Honorem: Three Seasons at Black Forest Farm
Karin Giusti's Memorial to First Responders
By: Adam Zucker - Oct 23, 2015
On September 11th, 2001, the citizens of New York City responded with resilience and courage, helping our city and fellow citizens through one of the great tragedy’s of modern history. Among those who lifted up the city by being there on the front line were the first responder emergency workers. These workers included (but not limited to) firefighters, EMS, and police officers. These heroes, in some cases, gave up their lives to save the lives of others. Many of the surviving first responders are suffering from lingering long-term health conditions.
Recently members of congress failed to uphold the Zadroga 9/11 Health and Compensation Act, which would have continued to provide health care and support to those first responders as well as anyone who was affected by being in proximity to Ground Zero. It is a farce that those elected to serve and protect the American people would let down the American heroes, who selflessly sacrificed everything that day. It is sadly ironic that these representatives vowed that they’d “Never Forget” September 11th, 2001, yet have clearly forgotten the true patriots from that fateful day.
Artist Karin Giusti’s partner was a 9/11 first responder, and the events of September 11th had both a profound affect on her life and . Stephen G. Schwarz was a member of the New York City Fire Department and helped with the recovery effort in the critical days following the attacks. Stephen ultimately would succumb to illnesses related to his heroism working inside the collapsed buildings.

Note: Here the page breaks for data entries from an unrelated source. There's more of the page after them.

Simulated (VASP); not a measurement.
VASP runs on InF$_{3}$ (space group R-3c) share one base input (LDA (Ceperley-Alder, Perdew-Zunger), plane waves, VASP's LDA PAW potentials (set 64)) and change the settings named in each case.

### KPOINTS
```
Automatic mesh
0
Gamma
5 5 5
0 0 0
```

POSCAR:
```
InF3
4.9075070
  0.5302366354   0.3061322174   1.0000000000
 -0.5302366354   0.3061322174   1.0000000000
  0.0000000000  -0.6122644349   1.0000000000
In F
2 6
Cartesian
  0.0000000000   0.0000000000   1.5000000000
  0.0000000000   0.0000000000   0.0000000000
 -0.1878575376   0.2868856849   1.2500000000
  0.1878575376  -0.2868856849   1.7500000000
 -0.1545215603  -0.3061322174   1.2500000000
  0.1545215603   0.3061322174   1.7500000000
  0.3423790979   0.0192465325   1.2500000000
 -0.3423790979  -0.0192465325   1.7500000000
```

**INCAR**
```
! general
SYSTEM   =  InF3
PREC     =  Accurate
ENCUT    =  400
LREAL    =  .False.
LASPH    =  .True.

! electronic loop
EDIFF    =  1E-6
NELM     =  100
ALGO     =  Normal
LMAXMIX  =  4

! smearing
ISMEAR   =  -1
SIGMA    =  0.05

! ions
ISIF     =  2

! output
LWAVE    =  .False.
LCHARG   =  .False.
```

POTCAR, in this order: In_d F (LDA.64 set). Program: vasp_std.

For six years Stephen and Karin lived on a bucolic farm in Upstate New York until Stephen’s untimely death in 2010 at the age of 49. Giusti’s current solo exhibition at the Brooklyn nonprofit artspace Smack Mellon is a poignant memorial to Stephen. The exhibition incorporates photography in the round to create awe-inspiring sculptures that envelop and illuminate the galleries large cylindrical columns. Honorem: Three Seasons at Black Forest Farm, is intended to be in tradition of artistic monuments such as Saint Gardens’ tomb sculpture for Clover Adams and Maya Lin’s Vietnam War Memorial.
The piece allows for viewers to contemplate emotion and grief by creating a psychological landscape that is a terrain frozen in space and time. Giusti started photographing the farm shortly before Stephen’s death and continued after he passed away. She started with her feet working her way up the trees and sky and then down to the ground again. She stitched together the photographs resulting in a journal of sorts, realizing that there were connections where her body collided with the landscape and then seemed to disappear.
Each pillar projects a different seasonal landscape, which becomes a metaphor for the transition between grief and catharsis. Adding to the multi-dimensionality of the piece is a looped soundscape that Giusti recorded on the farm. The sound of birds chirping, wind blowing, and Stephen chopping wood helps our experience transcend beyond the gallery walls. The piece excels in its subtlety, the only evidence of Giusti and Stephen exists in Giusti's shadow within the sculptural columns and the sounds of Stephen chopping wood.
How to honor the dead and express the universal passage of sorrow to acceptance are issues that have preoccupied Giusti since Stephen’s passing. The work has become a cathartic process for Giusti to be able to work once more inside the studio after a period of grief and reflection. Another resulting occupation for Giusti was the scientific study of M theory and how it alludes to, as MIT theorist Max Tegmark stated, “our lives being ingrained in space time.” This statement reverberates around the installation, where the enclosed space is not for living organisms but for memory alone.
Giusti stated that "My physical presence seems to implode upon itself and float like a craft, my hair turning to vapors." Her sense of time became altered by loss. When she returned to her studio and examined the raw photographs she began to stitch them together and she made a profound connection to String Theory. The resulting photographs appear as kaleidoscopic membranes in an all-encompassing moment.
The artist and Smack Mellon will dovetail her installation in honor of Stephen with an information dissemination campaign to restore health to first responders. The #BringItHome campaign, on Sunday, November 8th, from 3 to 6 pm will encourage people to contact family and friends outside of the tri-state area and ask them to write to their representatives encouraging them to sign on to sponsor the Zadroga Act bill and get it passed.
Honorem: Three Seasons at Black Forest Farm is on view through December 13, 2015 at Smack Mellon, 92 Plymouth Street, Brooklyn NY.